Mary McLeod Bethune
Mary McLeod Bethune was born to formerly enslaved parents in South Carolina, the fifteenth of seventeen children. She walked five miles to school. She grew up to found a school of her own with $1.50, five girls, and boxes for desks. That school became Bethune-Cookman University. She also founded the National Council of Negro Women, advised four U.S. presidents, and was the only Black woman at the founding conference of the United Nations. She built institutions because she understood that access to education was the foundation of everything else.
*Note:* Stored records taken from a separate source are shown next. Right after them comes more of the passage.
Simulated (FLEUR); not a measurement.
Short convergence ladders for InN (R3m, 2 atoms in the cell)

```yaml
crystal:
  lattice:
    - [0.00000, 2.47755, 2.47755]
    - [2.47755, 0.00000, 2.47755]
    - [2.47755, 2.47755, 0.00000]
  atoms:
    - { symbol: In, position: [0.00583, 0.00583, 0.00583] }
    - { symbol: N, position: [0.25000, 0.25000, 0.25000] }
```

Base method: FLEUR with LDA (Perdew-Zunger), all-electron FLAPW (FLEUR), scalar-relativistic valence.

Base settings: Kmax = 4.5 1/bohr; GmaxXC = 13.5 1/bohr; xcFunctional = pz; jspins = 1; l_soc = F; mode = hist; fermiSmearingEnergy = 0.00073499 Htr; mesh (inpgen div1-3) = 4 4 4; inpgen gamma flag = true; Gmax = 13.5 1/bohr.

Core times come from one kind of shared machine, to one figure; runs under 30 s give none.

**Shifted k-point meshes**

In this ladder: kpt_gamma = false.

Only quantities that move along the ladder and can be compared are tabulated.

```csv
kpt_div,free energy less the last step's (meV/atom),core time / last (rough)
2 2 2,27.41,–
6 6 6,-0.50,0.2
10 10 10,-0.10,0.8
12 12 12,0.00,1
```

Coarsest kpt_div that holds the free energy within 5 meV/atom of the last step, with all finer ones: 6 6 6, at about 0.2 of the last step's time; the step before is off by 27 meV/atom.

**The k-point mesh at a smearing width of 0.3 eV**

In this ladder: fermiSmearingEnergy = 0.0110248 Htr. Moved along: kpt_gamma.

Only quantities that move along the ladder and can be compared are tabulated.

Mary McLeod Bethune was born in 1875 in Mayesville, South Carolina, the fifteenth of seventeen children of Samuel and Patsy McLeod, who had been enslaved. Her parents became sharecroppers after emancipation. She was one of the few children in her community who had access to a school, and she walked five miles each way to attend. She knew education was the doorway to everything else.
She trained at the Moody Bible Institute in Chicago and attempted to go to Africa as a missionary. Denied that opportunity, she turned her attention to the South. In 1904, she opened the Daytona Literary and Industrial Training School for Negro Girls in Daytona Beach, Florida, with $1.50 in capital, five young students, and improvised materials including boxes used as desks and charcoal burned for pencils.
She built the school through relentless fundraising, charming wealthy white donors including James Gamble of Procter and Gamble, who became a supporter. She organized bake sales. She never stopped expanding. In 1923, the school merged with Cookman Institute in Jacksonville and eventually became Bethune-Cookman University, which continues to operate today.
She founded the National Council of Negro Women in 1935 to coordinate the work of dozens of Black women's organizations into a unified political force. She was appointed by President Franklin D. Roosevelt to head the Division of Negro Affairs within the National Youth Administration, making her the highest-ranking Black woman in the federal government to that point in history. She was sometimes called the First Lady of the Struggle and the godmother of civil rights.
In 1945, she was the only Black woman present at the founding conference of the United Nations in San Francisco. She lived to see the beginning of the modern civil rights movement and died in 1955, just months before Rosa Parks refused to give up her bus seat in Montgomery.
The whole world opened to me when I learned to read.Mary McLeod Bethune
She started a school for Black girls with $1.50 and built a university. She did it during an era when Black education was systematically underfunded, Black teachers were regularly fired for organizing, and Black women had virtually no formal political power. The cost was constant: fundraising from people who often saw her as performing a service for them, navigating white philanthropists without ceding control of her vision.
Mary McLeod Bethune built institutions because she understood that the individual act of getting an education, as important as it was, could be taken away. An institution, a school, a council, a foundation, was harder to erase. She thought in terms of infrastructure because she understood that progress requires structures that outlast individual people.
Bethune-Cookman University is still open. The National Council of Negro Women is still operating. The records she kept and donated to the National Archives are still used by historians. She built things that lasted because she understood that was the only kind of building that mattered.